- 4 cups Chicken Broth (Salted)
- 2 cans Coconut Milk
- 4oz Vermicelli
- 10-15 Shrimp with the shells
- 2 large Chicken Breast
- 3 Lemongrass
- 6 Galangal* or Ginger sliced thin
- 2 tbsp Fish Sauce
- Lime (juice)
- 3 tbsp Fresh Cilantro
FOR THE HEAT, EITHER
- 3 Birds eye chili*add 1 more for extra heat
- 1 tsp Red Thai Chili Paste
Thailand’s most famous soup recipe is healthy and simple to prepare. However if you’re not accustomed to cooking Thai food Bubba explains, then you’re going to have to source out some ingredients to make this recipe. Nice thing is that once you find them, you can store them and reuse them for creating this recipe or a number of other Thai recipes which call for similar ingredients. Its completely up to you if you want to cook this soup the traditional way using “Galangal”, “Lemongrass”, and Kaffir Leaves which most Asian food stores carry OR you can purchase a bottle of “Tom Yum paste” which most major groceries stores carry and this soup will turn out just as great. If you’re going to make it the more traditional way then Bubba recommends buying the “Galangal”, “Lemongrass”, and Kaffir lime leaves frozen because this way you will get twice the amount and then you will have plenty extra in stock for the next time to make this soup. You will find the two different cooking methods below.
To make the Soup:
Start by preparing the paste:
- You can either use the store bought “Tom Yum Paste” or make it yourself.
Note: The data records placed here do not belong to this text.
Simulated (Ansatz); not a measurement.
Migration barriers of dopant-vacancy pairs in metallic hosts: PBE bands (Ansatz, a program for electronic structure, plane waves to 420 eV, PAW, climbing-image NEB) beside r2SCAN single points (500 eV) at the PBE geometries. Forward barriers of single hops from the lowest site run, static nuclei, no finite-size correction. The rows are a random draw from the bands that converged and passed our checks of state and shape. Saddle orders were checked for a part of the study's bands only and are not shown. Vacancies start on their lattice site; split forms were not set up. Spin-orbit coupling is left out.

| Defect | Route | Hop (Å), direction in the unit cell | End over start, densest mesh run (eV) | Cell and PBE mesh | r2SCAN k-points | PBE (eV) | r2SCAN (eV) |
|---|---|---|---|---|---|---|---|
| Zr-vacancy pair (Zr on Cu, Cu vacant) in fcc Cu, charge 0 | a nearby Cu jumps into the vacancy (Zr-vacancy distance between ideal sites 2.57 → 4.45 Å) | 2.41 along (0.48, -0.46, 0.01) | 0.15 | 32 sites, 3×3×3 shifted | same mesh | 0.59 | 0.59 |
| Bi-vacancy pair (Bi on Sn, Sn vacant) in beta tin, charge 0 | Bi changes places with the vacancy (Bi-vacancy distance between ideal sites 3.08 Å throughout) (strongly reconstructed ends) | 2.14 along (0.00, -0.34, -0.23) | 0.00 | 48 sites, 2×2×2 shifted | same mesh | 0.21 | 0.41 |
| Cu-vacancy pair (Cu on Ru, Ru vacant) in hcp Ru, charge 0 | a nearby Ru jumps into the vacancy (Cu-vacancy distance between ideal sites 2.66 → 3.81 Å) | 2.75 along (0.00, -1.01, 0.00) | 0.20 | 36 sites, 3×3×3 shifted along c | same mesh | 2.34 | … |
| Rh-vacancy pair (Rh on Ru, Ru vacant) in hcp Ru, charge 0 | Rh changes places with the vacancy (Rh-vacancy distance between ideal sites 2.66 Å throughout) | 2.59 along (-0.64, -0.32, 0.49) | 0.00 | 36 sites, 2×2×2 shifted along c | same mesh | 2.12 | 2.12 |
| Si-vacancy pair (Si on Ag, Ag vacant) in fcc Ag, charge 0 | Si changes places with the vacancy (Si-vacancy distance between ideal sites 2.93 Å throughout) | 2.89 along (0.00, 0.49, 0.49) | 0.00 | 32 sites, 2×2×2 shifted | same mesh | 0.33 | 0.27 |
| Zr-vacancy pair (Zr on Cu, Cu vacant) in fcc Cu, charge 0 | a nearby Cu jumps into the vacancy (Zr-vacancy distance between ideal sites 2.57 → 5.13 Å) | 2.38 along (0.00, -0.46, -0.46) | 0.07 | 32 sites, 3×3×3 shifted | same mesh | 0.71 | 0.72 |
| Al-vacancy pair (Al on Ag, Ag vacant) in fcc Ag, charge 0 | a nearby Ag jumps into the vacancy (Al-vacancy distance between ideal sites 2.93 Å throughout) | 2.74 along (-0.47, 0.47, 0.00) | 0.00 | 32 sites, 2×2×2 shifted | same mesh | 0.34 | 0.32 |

- To make yourself, start by tearing the “Kaffir lime leaves” in half to release there flavor. Then slice the bottoms of the lemongrass stalk off and peel away any dried outer layers. Then smash with a rolling pin to soften the stalk which will release the flavors. Cut open your “Thai Bird’s Eye Chilies” (wear gloves as there hot) and remove the seeds, or use “Red Thai Chili Paste” in replace of. And then also tear the “Kaffir lime leaves” in half to release there flavor too, and set aside it all aside.
- You will need the heads and shells of 15 prawns. Fry the prawn shells (with some olive oil) in a stockpot until pink, then add your four cups of Chicken Stock and bring to boil. Simmer covered on medium ~ low for 5 minutes, and discard shells. You can also add more shrimp shells/heads if you want a stronger shrimp stock.
- Soak your Vermicelli rice in warm water for 10 minutes, drain and set aside.
- Wash your Chicken thoroughly, slice and add it to the stock.
- Now put the bruised “kaffir limes leaves, lemongrass and galangal slices” or “Tom Yum Paste” in a pot and simmer over low heat for 15 minutes (never allowing it to boil) until the liquid is infused with all those delicious Thai flavors. Then remove the lemongrass, and galangal slices and discard.
- Next, add in the Vermicelli noodles, your shrimp, and then either the “Thai Bird’s eye chilies” or “Red Thai Chili Paste” cook till the shrimp is no longer pink.
- Remove from heat and stir in the cilantro and lime juice. Serve immediately
In Thailand Tom Yum soup is served with rice and or another Thai dishes. However I like to add Vermicelli noodles to this soup and it becomes a meal.
- Add in the lime last, you do not want to cook the lime because it will ruin the flavor.
- Lemongrass, Galangal and Kaffir lime leaves along with Thai Red Chili Paste can be found in most Asian grocery. And Tom Yum Soup Paste, can be found in most Supermarkets.
- What I do is buy my “Lemongrass”, “Galangal” and “Kaffir lime leaves” in frozen packs that my Asian grocery carries. This lasts much longer, and enables me to make this soup a few dozen times before I need to restock.